Though I’ve taken some flack recently over using Lewis’ ideas to illustrate truths, I must continue to do so despite the acknowledged errors in his theology. Following our Lord Christ’s narrow Way does not demand that we follow Him with narrow minds. I’ve discovered errors in my own understanding of theology, and I expect to do so again, and the only way to continue with that program of self-correction is to keep my mind open to God’s Truth. I will always stand squarely on God’s Word as my exclusive source of eternal Truth, but that does not preclude others’ words opening my eyes to Biblical Truth that I have not yet discovered, or better understanding Truth-related concepts. With that disclaimer, here’s Uncle Jack.
Remember that, as I said, the right direction leads not only to peace but to knowledge. When a man is getting better he understands more and more clearly the evil that is still left in him. When a man is getting worse he understands his own badness less and less. A moderately bad man knows he is not very good: a thoroughly bad man thinks he is all right. This is common sense, really. You understand sleep when you are awake, not while you are sleeping. You can see mistakes in arithmetic when your mind is working properly: while you are making them you cannot see them. You can understand the nature of drunkenness when you are sober, not when you are drunk. Good people know about both good and evil: bad people do not know about either.
Uncle Jack, in his inimitable style, expressed a concept that I call, “Can’t see the forest for the trees.” When you’re in sin, you can’t see it for what it is, rather like magnifying a photograph to the pixel or grain-level, where the colored dots mean nothing to you. If you’re a serious Christ-follower, a similar phenomenon effects your appreciation of your spiritual life; though you hunger and thirst for righteousness, you can often forget how far behind you’ve left your former life of sin.

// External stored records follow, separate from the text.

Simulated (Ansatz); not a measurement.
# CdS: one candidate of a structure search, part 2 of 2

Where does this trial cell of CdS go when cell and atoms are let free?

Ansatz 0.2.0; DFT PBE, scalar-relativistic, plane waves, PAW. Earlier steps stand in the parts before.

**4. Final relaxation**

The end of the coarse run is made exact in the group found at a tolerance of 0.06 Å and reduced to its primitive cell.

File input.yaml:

That’s why you need faithful brethren close by to encourage you in those bummer times of forgetfulness, to remind you of who you are now, in Christ Jesus. In case that doesn’t ring a bell, it’s called the Church. Remember the exhortation of Hebrews 10:24-25 And let us consider one another in order to stir up love and good works, not forsaking the assembling of ourselves together, as is the manner of some, but exhorting one another, and so much the more as you see the Day approaching. Everyone will live to see, “The Day,” whether it comes for you alone, or for God’s entire church. So, be ready!